Are St. James Town highrises an early warning for city's aging apartment buildings?
Half a million people call these vertical communities home as recent problems show need for investment
Toronto's highrises are home to half a million people and the state of these buildings — the bulk of which were built in the 1950s to late 1970s — is under scrutiny after high-profile problems have left thousands scrambling to find somewhere to stay.
This week, the City of Toronto ordered the water, heat and power shut off at 280 Wellesley St. E. so the apartment building could be thoroughly inspected. The shutdown lasted more than 48 hours.
But Michael Plante, who had to hike 25 flights up to his apartment, was not complaining.
"Well, they're inspecting the equipment, which is a good thing — a stitch in time is worth nine," he said. "I'll manage while they fix the equipment and make sure everything is okay."
Resident Tom Park also took the shutdown in stride.
"Well, with the recent problems with the other buildings, I think they are coming in here just to make sure we don't have the same problems," he said. "It's preventative maintenance. It's an inconvenience, but better than us having to move out because of an electrical fire."
Last month, about 1,000 tenants in a neighbouring highrise at 260 Wellesley Street E. were without power for more than three days after a water pipe burst and flooded the building's electrical room.
Last August, at 650 Parliament St., an electrical fire in the basement caused extensive damage that's left 1,500 residents still unable to return to their homes.
The city has ordered inspections of highrises in St. James Town starting with these three apartment buildings.
Mark Sraga, director of investigation services for Municipal Licensing and Standards, said his officers along with investigators with Toronto Fire Services and the provincial Electrical Safety Authority conducted the audit.
"So those buildings are owned by the same ownership group. So we're first and foremost focusing on those buildings, because we've identified there's some commonality of issues in the three buildings," said Sraga.
And while these three buildings are undergoing scrutiny, the safety audits highlight a larger concern about Toronto's aging residential towers — and not just in St. James Town.
There are more than 1,000 "vertical" neighbourhoods in the city — some now approaching 70 years old and in need of renewal.
"We've looked to identify what other buildings in the city that meet a certain vintage of building where these problems may be more prevalent," said Sraga.

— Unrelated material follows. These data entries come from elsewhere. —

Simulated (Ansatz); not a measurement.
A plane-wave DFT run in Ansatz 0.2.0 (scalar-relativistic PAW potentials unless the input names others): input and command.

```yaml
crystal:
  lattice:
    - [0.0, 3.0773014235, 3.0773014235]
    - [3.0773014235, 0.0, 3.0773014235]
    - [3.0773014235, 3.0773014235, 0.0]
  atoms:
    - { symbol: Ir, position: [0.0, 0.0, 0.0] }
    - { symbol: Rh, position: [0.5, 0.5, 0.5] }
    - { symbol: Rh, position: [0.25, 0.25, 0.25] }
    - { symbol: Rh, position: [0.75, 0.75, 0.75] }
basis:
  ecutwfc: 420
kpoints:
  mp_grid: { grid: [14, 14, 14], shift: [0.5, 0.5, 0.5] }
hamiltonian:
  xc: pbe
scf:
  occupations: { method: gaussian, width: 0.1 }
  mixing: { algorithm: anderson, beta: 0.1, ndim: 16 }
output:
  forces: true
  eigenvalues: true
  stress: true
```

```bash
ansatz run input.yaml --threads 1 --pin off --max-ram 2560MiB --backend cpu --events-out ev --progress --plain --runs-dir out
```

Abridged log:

Under the city's RentSafeTO program — an apartment building standards bylaw enforcement program that began last year — Sraga said his officers have the authority to inspect all apartment buildings taller than three storeys with ten or more units.
"We will go in and do an evaluation of that building based upon 20 different areas and we look at cleanliness, elevator functionality, cleanliness in the hallways, the lobbies, the doors to the exterior, if intercom systems are all functional and working and if the grounds are maintained," he said.
Often superficial problems, such as a lack of cleanliness, could mean bigger problems with the electrical system or safety infrastructure, he said.
"When we identify a building that fails its evaluation and is not in fact being maintained, then we will do what we call a complete audit of that building," he said.
During that audit, his team will inspect and service electrical rooms and closets, sometimes accompanied by staff with the Electrical Safety Authority, who may also go in separately.
But with 30 bylaw officers to cover more than 3,500 apartment buildings, Sraga said they have to prioritize.
"We look at all our records and cross-reference our records to say, 'here's a group of buildings that nobody's really been in to look,' and go ensure those buildings are being properly maintained and operating and so there's no risk of catastrophic failure," he said, adding there are a relatively small group of operators that are red-flagged.
"Yes, we have completely negligent building owners. We have some building owners that want to do the right thing, but don't know how to do it and they need help from us to get there. And then of course we have the ones that lead by example and they're the responsible building owners," he said.
The penalties under the Provincial Building Code Act for negligent building owners are a maximum $50,000 fine on conviction for a first offence and can go up to $100,000 for subsequent convictions, he said.
Graeme Stewart is an architect with E-R-A Architects who is a passionate advocate for saving Toronto's aging stock of highrise buildings. He's helping to lead a national initiative called Tower Renewal — to re-invest and rejuvenate this vital housing stock.
"Today we talk about there being a shortage of affordable rental housing. It was the same in the late '50s and early '60s," he said, adding that same formula of private investment and public incentives needs to happen now if Toronto's highrises are to be saved.
Stewart said city bylaws and standards are necessary, but also said finance programs and education are needed to show what a retrofit should look like and how to do it.
"The challenge is it's just incredibly expensive and there's not a lot of market rationale for it," he said. "You can't just rely on the private sector to fix it. The costs are too high. And the only way they would do it is if they could raise rents, which is something that we certainly don't want to see happen."
And the time to do it is now, he said. Stewart estimates that as much as 50 per cent of the housing stock is aging and near the end of its first life cycle.
"We could be in real trouble if this [St. James Town] is our canary and we start seeing dozens and hundreds of buildings begin to fail," he said. "We could be in trouble as a region because we just cannot afford to lose this housing. And you can't build your way out of this. You couldn't replace this housing."